Isabel Hardman Isabel Hardman

Is he or isn’t he a racist? Why politicians don’t want to give a straight answer about Farage

Mainstream politicians, never known for giving a straight answer, have been giving particularly wibbly and unclear responses to one particular question today. Is Nigel Farage a racist and was what he said about Romanians moving in next door racist?

Ed Miliband did pick a particularly tortured definition of what Nigel Farage had said when asked about it on the Today programme. It was a ‘racial slur’ but Farage is not a racist, or at least, Miliband didn’t want to make politics more ‘disagreeable’ by accusing Farage of being a racist. But he did say that Farage was right to apologise. Helpfully, Nick Griffin pitched in to tell BBC News that Farage wasn’t racist, presumably on the basis that it takes one to know one.

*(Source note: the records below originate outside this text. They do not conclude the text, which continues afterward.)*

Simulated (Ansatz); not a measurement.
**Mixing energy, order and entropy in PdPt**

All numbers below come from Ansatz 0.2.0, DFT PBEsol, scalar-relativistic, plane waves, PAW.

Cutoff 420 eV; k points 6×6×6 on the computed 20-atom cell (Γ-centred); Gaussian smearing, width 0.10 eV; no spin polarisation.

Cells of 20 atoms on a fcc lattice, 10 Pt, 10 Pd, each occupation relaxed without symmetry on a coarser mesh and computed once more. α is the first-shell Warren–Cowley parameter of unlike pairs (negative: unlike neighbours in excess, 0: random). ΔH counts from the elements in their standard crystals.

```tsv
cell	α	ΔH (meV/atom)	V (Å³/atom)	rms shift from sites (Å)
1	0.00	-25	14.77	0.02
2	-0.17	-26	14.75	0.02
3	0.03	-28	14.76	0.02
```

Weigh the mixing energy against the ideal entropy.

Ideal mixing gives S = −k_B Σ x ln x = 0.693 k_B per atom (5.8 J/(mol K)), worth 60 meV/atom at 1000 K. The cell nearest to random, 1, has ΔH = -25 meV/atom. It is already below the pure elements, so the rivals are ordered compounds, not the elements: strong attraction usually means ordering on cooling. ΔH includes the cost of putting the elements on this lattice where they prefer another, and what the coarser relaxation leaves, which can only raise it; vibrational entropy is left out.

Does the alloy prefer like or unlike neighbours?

David Cameron decided that he would leave others to judge whether Farage was a racist, which is a very unusual example of a politician not intervening in a debate to give their own judgement. He told BBC News:

‘I think he has said in recent days some really pretty unpleasant things and he even himself has had to admit that he got it wrong. So I’ll leave others to judge, but what I’ve heard from some of the candidates, some of the donors to the party is a succession of pretty appalling things.’

Why are the party leaders dancing so carefully around what they think of Nigel Farage? The first reason is that Ukip is not a racist party and so to brand it as such would be a lie. Perhaps there is also confusion over whether stereotyping of Romanians is xenophobic rather than racist.

But the second is that to brand Ukip and Nigel Farage racist would also damage the three parties, who are all bleeding voters to Ukip. David Cameron may have upped his aggression on Ukip in the past couple of weeks, but he is still keeping his language in check, and tries to gloss over the ‘fruitcakes, loonies and closet racists’ line of yesteryear. Miliband meanwhile needs to avoid straying into Gillian Duffy-style behaviour and conflating concern about immigration with racism.

Both men know that these sorts of approaches feed the Ukip persecution complex no end, which in turn helps the party to recruit supporters. The sense that you are being persecuted by mainstream politicians and the press makes you pull together as a band of voters, not separate. Hence the careful words of the normally plain-speaking Eric Pickles at the weekend, and of Ed Miliband and then David Cameron today.

But then other MPs lower down the ranks think it’s worth accusing Farage of making racist comments. David Lammy told the Daily Politics that ‘what Nigel Farage said over the weekend was racist. So I’m clear: he’s a racist’. The Labour MP did try to avoid contrasting what he had said with Miliband’s earlier comments, saying ‘I think it’s not helpful to get into a pedantic discussion over the difference between a racial slur and racism. He is the leader of a national party. He should not be slurring whole communities of Romanians and describing them as bandits and criminals’.

Yvette Cooper also told ITV News that ‘it’s not racist to be worried about immigration or to want stronger controls, but it is racist to somehow stir up fears about Romanians living next door. So Ukip should say they were wrong on that’.

For once, then, it’s the Conservatives who have a united voice on Ukip, even if they are disguising what they really think behind careful words. Labour may want to develop a party line too on the is-he-or-isn’t-he-racist question before the entire PLP finds itself being surveyed as to whether it agrees with Miliband or with Cooper and Lammy.